Currently Dean of Graduate and Professional Women, Mrs. Kerby-Miller will be academic vice-president while Mrs. Bunting serves a one-year term on the Atomic Energy Commission; she said in an interview Tuesday that she hopes to strengthen all of Mrs. Bunting's programs, particularly the House system and the advisory plan.

The House system, instituted by Mrs. Bunting in 1961, creates an environment in which students can best develop their talents, Mrs. Kerby-Miller said. She oxplained that it contributes to broadening the opportunities of Cliffies "by bringing more of the Faculty into the Houses, and thus promoting a closer relationship between the Faculty and Radcliffe."

Women particularly require advice during college, she said, since "they have a different kind of need than men. A man can look forward to a specific career, while a woman must keep her future open to alternatives." The university is a particularly good place for women, she added, because it offers the maximum of choice.

Radcliffe women of today, "have more faith in the values of scholarship, and in the values of discovery than they did when I first came here in 1946," she noted.
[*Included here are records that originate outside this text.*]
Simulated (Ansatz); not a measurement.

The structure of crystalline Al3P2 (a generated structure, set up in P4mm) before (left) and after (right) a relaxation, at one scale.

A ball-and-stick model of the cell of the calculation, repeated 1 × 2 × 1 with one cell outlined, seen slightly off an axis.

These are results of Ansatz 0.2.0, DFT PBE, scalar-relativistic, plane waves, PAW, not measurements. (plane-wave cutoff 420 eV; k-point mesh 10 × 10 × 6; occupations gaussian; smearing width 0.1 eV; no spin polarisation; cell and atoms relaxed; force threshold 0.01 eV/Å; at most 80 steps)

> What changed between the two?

Mrs. Kerby-Miller attributes this development to the disappearance of the confusion and lack of direction which always follows a war. The recent increase in scientific research and discovery has also encouraged many people to look forward to making their own contributions to human advancement, she continued.

Rules 'Over-Discussed'

Radcliffe is not having more of a problem with the rules issue than other colleges, she said, claiming that this question has been "over-discussed." Since Radcliffe has so recently faced "the matter of students taking adult responsibility," she feels it is too early to form an opinion on the recent rules change allowing sophomores to sign out overnight without permission.

Mrs. Kerby-Miller graduated from Rockford College in Illinois in 1924. She received her master's and doctorate degrees from the University of Chicago, where who was an instructor in English from 1929 to 1938. She was dean of freshmen at Wellesley before she came to Radcliffe in 1946.